Written by Jason Pirodsky
Expats.cz Staff Writer
(NOTE: please click here for an updated version of this article for 2009)
Winter is now in full gear, and so is another popular activity in the Czech Republic: skiing. While the Czech Republic doesn´t have the highest mountains or best slopes in Europe, there are plenty of ski resorts in the country, stretching from the German-Czech border to throughout Moravia. Intensive skiers are likely to look elsewhere, though: the Austrian Alps, for example, are a nine hour car ride from Prague, and boast competitive prices for skiing and lodging (though food - eating out - and other goods will be more expensive) and some of the best all-around skiing in Europe. The average height of a mountain in the Alps is nearly twice that of the tallest mountain in the Czech Republic, and the resorts are also best equipped for sport. For fun, however, there´s no shortage of places to ski in the Czech Republic, some of which are just an hour from Prague.
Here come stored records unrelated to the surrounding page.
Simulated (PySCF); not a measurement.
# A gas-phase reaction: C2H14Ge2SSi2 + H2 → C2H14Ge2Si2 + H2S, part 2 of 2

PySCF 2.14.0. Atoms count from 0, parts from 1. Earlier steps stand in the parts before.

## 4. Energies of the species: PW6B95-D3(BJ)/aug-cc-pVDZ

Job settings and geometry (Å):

First off, an invaluable resource for skiing in the Czech Republic:
This site gives you up-to-date information on everything you need to know about a particular mountain/resort: skiing conditions, amount and type of snow, temperature, maps and more; even updated (hourly) stills and price lists for most of the resorts, grouped together by mountain range. All of the information on the site - including a brief description for most of the resorts - is in English.
So where to ski?
The mountains in the Krkonoše range, located at the Czech-Polish border near Germany (about 1-2 hours north of Prague) are some of the most popular. The resorts in Krkonoše include Špindlerův Mlýn (Svatý Petr), Harrachov, Pec pod Sněžkou, Prkenný Důl - Family Skipark, along with many others. The skiing here is generally the best in the Czech Republic: the resorts have the best equipment and the slopes are well maintained; the area is where many winter sporting events are likely to take place. Krkonoše also boasts the highest mountain in the Czech Republic, Sněžka, which is about 1600 meters tall. The area also features the highest volume of tourists: during peak seasons (generally Christmas through early March, though mid-January usually sees a decline in volume) some resorts can become overcrowded, meaning some long waits to get up the hills. Špindlerův Mlýn is likely the most popular resort in Krkonoše, and thus the Czech republic as well; it features an abundance of hotels, pensions, slopes, cross-country skiing trails, and areas for other winter sports, and likely the best maintenance of all of it. The prices for skiing and accommodation at Špindlerův Mlýn are also some of the highest in the Czech Republic, comparable to the Austrian Alps.
The Jizerské hory range, 60km west of Krkonoše and an hour north of Prague (by Liberec near the German-Czech border), is another somewhat popular range, though much less so than Krkonoše. There are a number of slopes and resorts, and while the skiing may not be the best in the Czech Republic, there are also some interesting attractions. Hotel Jested boasts an impressive tower on top of a large mountain (see: www.jested.cz), and Liberec also features aquapark Centrum Babylon (www.centrumbabylon.cz). A package deal including passes for the aquapark, skiing, and transportation from Prague can be purchased, and would make for an interesting weekend (or longer).
Further west, by the German-Austrian border, are the mountains of Šumava. The mountains here have a lower elevation, but the resorts are cheaper and less crowded. The area is also better for families and beginners, with many ski schools and easier slopes. Resorts here include Špičák and Kašperské Hory.
The mountains of Krušné hory, at the border of Germany and North Bohemia, are much cheaper and less crowded, but they are also not as well-equipped. Orlické hory is another similar range: 60km behind Krkonoše near the Czech-Polish border, the mountains have a lower elevation, the area is cheaper and less crowded, but the slopes can´t compare to Krkonoše. Both of these mountain ranges are more recommended for their cross-country trails, with some interesting sights, both natural and man-made.
Further from Prague are a couple of Moravian ranges deserving of mention. Jeseniky, about four hours northeast of Prague by car, is one of the more popular ranges in Moravia, with one of the highest mountains in the Czech Republic - Praded. The downhill skiing at the Jeseniky slopes is some of the best in the Czech Republic after Krkonoše, and although the area is very popular, it´s a huge range with many resorts, meaning overcrowding usually isn´t a problem. The area also receives a lot of snow, especially compared to the Bohemian ranges. Also in Moravia is the smaller range of Beskydy, 3-4 hours East of Prague, which doesn´t have the elevation or top downhill skiing of Jeseniky, but does offer some nice cross-country trails through untouched nature, and a very relaxed atmosphere with traditional Czech culture and folklore.
There´s plenty of other mountains and ski resorts throughout the Czech Republic as well; I´ve only listed the more popular ones. While the intensive skier may want to head to the Alps or elsewhere, the casual skier should find plenty of fun throughout Czechia.